Evaluation of N2O and CO2 hot moments in managed grassland and cornfield, southern Hokkaido, Japan

• We assess temporal variability of long-term N2O and CO2 fluxes.
• We investigate the reasons inducing potential N2O and CO2 hot moments.
• We identify the contribution of N2O and CO2 peak emissions at annual timescales.
• N2O flux was much greater episodic than CO2 flux.

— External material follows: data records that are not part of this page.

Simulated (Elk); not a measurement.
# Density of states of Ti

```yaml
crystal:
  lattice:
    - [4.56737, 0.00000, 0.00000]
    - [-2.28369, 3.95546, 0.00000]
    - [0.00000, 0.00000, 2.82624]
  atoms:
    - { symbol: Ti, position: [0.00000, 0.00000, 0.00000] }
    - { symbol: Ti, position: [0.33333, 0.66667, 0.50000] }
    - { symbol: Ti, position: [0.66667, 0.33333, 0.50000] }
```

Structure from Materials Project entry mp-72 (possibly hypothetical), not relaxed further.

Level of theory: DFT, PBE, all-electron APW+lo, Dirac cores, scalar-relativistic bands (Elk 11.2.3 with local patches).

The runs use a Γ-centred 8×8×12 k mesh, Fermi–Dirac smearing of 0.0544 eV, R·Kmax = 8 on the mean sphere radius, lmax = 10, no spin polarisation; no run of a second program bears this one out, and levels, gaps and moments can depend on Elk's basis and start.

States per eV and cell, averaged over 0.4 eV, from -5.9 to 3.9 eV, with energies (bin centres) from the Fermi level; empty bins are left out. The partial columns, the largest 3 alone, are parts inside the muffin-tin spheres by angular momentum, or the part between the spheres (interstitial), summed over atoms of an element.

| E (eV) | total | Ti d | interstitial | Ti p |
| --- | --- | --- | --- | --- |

Soil nitrous oxide (N2O) and carbon dioxide (CO2) fluxes from managed grassland (2004 to 2009) and cornfield (2009 to 2012) in southern Hokkaido of Japan were monitored by closed chamber method at three plots applied with fertilizer (F), manure plus fertilizer (MF), and no-fertilizer (CT), respectively. The hot moments of N2O and CO2 flux were analyzed by box plot method using upper fence (UF, UF = Q3 + 1.5 × (Q3 − Q1), where Q1 and Q3 are the 25 and 75 percentiles, respectively) as a threshold. Events affecting N2O and CO2 hot moments were identified, and N2O and CO2 fluxes in hot moment and non-hot moment were statistically analyzed. Peak N2O fluxes in managed grassland and cornfield were up to 1291 and 2461 μg N m− 2 h− 1, respectively, and peak CO2 fluxes were 623 and 442 mg C m− 2 h− 1, respectively. Threshold of N2O peak was higher in cornfield than in grassland due to higher fertilization and NO3− concentration in cornfield (100 kg N ha− 1 and 28.4 ± 31.8 mg N kg− 1, respectively) than in grassland (45.5 kg N ha− 1 and 2.6 ± 5.5 mg N kg− 1, respectively). The number of N2O hot moments exceeding the threshold of UF accounted for 17% in grassland and 12% in cornfield to total number of observations, and was largest in MF plot, followed by F and CT plots. But CO2 hot moments were only 0.5% in grassland and 0.4% in cornfield. Temperature more than 20 °C, rainfall, harvest, fertilizer and manure applications and tillage were the important events promoting N2O hot moments. In grassland, all events other than tillage contributed to N2O hot moment significantly. Combined chemical fertilizer application with harvest increased the frequency of N2O hot moments in grassland significantly, while in cornfield, which had higher concentration of NO3−, events of temperature more than 20 °C, rainfall and tillage caused N2O hot moment. Regardless of the events causing N2O hot moment, grassland and cornfield showed that N2O emission in hot moments accounted for more than half of the annual total emission in F and MF plots.